A Pakistani man, who received training to join Lashkar-e-Tayiba terrorist network in Jammu and Kashmir, has been sentenced in the United States to 10 years and six months in prison.
Mohammad Aatique, 31, was first to be sentenced among a group of 11 people indicted in Pennsylvania and Virginia in July for training with assault rifles.
Aatique, an electrical engineer by profession, had entered into a plea bargain with the prosecution under which he pleaded guilty to going to Pakistan after September 11, 2001 terrorist attacks to train with Lashkar.
Of the remaining suspects, three have pleaded guilty to weapons charges and the trial is set to being in February next year.

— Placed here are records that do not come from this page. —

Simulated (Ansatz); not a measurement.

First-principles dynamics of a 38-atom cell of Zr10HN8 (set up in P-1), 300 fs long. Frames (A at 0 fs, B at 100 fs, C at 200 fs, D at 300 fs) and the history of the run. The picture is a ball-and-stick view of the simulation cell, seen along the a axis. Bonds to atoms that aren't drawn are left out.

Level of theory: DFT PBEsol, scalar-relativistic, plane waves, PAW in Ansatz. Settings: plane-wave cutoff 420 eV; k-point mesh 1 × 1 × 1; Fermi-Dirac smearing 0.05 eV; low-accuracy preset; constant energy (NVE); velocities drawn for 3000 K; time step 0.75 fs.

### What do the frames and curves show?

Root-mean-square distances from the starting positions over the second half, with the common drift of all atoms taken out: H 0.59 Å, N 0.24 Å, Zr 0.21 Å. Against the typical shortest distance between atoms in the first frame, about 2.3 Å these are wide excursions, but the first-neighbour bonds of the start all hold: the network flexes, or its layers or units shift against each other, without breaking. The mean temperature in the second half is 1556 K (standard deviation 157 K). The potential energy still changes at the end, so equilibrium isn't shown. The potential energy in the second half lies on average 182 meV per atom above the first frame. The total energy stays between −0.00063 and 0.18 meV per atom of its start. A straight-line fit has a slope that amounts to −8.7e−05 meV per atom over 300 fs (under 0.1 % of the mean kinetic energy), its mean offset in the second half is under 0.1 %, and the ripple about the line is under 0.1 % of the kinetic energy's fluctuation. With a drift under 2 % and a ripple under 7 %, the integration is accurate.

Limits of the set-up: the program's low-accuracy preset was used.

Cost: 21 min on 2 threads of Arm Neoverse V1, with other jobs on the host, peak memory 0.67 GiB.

A US Federal Court in Pennsylvania on Wednesday gave Aatique mandatory 10 years sentence for firearms violations, but only six months for conspiring to violate the US Neutrality Act.
He could have got five years on the conspiracy charge but the judge decided on a lesser prison term as he was considered among people in lower in hierarchy of conspirators.
The government had raised no objections to the period of Aatique's prison term, apparently satisfied with his cooperation during the probe of what prosecution called 'the Virginia jihad network'.
"You were one of the lower ones in the conspiracy," US District Judge Leonie M Brinkema told Aatique, as she gave him far less than the five-year sentence he could have faced on the conspiracy charge.
"I regret my actions and I apologise to the society for the problems I have caused," Aatique said before Brinkema announced the sentence.